2004 Denver Annual Meeting (November 7–10, 2004)

Paper No. 8
Presentation Time: 10:00 AM

MULTI-SCALE DUNES OF THE MISSISSIPPI RIVER: THE ANALYSIS OF TIME VARIATION OF PROBABILITY DISTRIBUTIONS OF BED ELEVATION AS A STEP TOWARD THE UNDERSTANDING OF BEDLOAD SEDIMENT TRANSPORT


LECLAIR, Suzanne F., Department of Earth and Environmental Sciensces, Tulane Univ, 120 Dinwiddie Hall, 6823 St. Charles Avenue, New Orleans, LA 70130, leclair@tulane.edu

Recent developments of sediment continuity models have demonstrated the relationships between dune morphology, especially trough-scour depth, and the composition and rate of sediment transport. The probability distribution of bed elevation over a train of dunes is a key element of these new depth-continuous models, i.e. without distinct bed layers. These models are yet essentially theoretical and there exists only limited experimental data to implement them. This paper presents much needed results from the field.

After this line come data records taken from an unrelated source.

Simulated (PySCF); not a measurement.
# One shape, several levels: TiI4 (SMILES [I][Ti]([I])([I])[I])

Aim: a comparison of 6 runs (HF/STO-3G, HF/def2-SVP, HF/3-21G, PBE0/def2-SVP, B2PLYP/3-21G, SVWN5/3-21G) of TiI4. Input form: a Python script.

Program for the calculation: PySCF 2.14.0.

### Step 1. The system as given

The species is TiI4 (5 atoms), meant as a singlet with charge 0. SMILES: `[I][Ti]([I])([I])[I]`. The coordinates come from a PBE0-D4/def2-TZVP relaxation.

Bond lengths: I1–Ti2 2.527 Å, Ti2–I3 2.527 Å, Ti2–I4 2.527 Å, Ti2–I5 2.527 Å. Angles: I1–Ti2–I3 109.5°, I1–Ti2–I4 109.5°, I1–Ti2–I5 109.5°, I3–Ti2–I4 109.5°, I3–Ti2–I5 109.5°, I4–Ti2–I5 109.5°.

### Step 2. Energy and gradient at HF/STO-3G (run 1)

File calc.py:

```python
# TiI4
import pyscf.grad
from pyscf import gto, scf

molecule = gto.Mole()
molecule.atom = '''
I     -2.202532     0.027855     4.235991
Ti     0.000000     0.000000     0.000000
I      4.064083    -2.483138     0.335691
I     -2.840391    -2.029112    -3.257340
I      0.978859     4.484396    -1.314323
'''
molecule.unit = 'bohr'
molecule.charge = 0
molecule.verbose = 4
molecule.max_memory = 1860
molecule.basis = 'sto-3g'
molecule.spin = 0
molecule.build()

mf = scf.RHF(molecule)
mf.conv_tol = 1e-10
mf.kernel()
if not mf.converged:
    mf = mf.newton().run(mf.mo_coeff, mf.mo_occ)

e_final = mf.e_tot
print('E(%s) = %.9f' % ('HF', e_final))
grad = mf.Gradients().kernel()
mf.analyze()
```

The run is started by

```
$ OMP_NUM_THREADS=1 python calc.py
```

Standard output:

Data from multibeam surveys (USACE) during the annual highest discharge of the Mississippi River was analyzed. The study site, located at the Red Eye Crossing, covers a stretch 5700-m long and 75-m wide corresponding to the thalweg and an area of about 350 m x 50 m over a point bar. Sediment in the channel is composed of very well sorted, fine sand.

The bathymetry shows multi-scale dunes that are not always superimposed on each other but adjacent, although all migrate on macro sandwaves scaling with channel width (1 km) and planform. Mean flow depth was 27 m and velocity was about 1.8 m/s. Preliminary results give length of 120 m and height of 3 m for symmetric dunes with superimposed asymmetric dunes about 11-m long and 1-m high. Similar ‘small’ dunes migrate on the point bar but others in the channel are twice as long for similar height. Dunes near the river bend average 69-m long and 2.6-m high, with celerity up to 2 m/h. The analysis of the probability distributions of bed elevation allows encompassing these multi-scale dunes and/or selecting specific river sections. The probability-distribution curves vary little for a 24-hour interval, hence suggesting steady sediment supply and transport rate. The dimensionless curves for the thalweg data compare well to experimental results at high sediment transport stage. Depth-continuous models for sediment continuity are promising for scale-integrated studies of sediment transport. Future research includes relating probability distributions of bed elevation to estimates of sediment transport from acoustic measurements and to the texture and structure of preserved stratigraphy.